HPC in imaging implies Parallelization.
For large data sets in Continuum mode ingle processor imaging is dominated by gridding and degridding of the data (larger than 80% of the time); for large data sets in spectral cube mode (the deconvolution of the the images also become significant).
We have parallelized at 2 levels the gridding and degridding.
In a multithreaded approach the grid is shared among threads with each threads having exclusive access to only a section of the grid (each thread decide which part of the visibilities is useful to them)
In a multiprocess approach, we use the one master - multiple children design (which can be deployed on a beowulf cluster), each child process have a copy of the grid but is provided only a section of the visibility data to work on and at the end of the process the master process reconcile all the grids to make the final image in the continuum case and deconvolution is done . For the spectral cube case the data is partitioned along the spectral axis and each child is assigned the gridding/degridding and deconvolution with the master doing the final resulting cube reconciliation.

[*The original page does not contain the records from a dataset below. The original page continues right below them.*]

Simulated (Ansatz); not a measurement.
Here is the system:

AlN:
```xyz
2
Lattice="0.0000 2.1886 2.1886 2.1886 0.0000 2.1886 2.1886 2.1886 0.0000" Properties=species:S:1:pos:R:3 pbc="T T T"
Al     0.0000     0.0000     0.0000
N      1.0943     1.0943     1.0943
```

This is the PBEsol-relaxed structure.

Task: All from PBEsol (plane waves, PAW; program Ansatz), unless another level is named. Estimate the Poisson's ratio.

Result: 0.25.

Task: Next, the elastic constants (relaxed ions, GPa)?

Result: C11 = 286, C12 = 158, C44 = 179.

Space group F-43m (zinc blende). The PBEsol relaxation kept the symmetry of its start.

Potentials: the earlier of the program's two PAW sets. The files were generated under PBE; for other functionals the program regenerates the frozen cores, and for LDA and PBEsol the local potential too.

With this design depending on memory and cpus available on each node we may do a combination of multiprocess - multithread gridding on each node.
Note that simple gridding/degridding(*) per process or thread consumes data at around 80MB/s on a 2012 Intel's Xeon E5 chip. Thus if the visibility data on disk cannot be fed to each core of a node at that rate then the parallelization speed up gets limited. So the cluster and/or desktop have to have access to I/O system that can support roughly 80MB/s per core available. The data I/O requirement can be relaxed for more complicated gridding/degridding (WProjection, Mosaic/AProjection) as the number of cpu cycles per i/o byte is much larger than simple gridding/degridding
(*) Simple gridding/degridding is gridding with a 7 x 7 pixels spheroidal convolution function.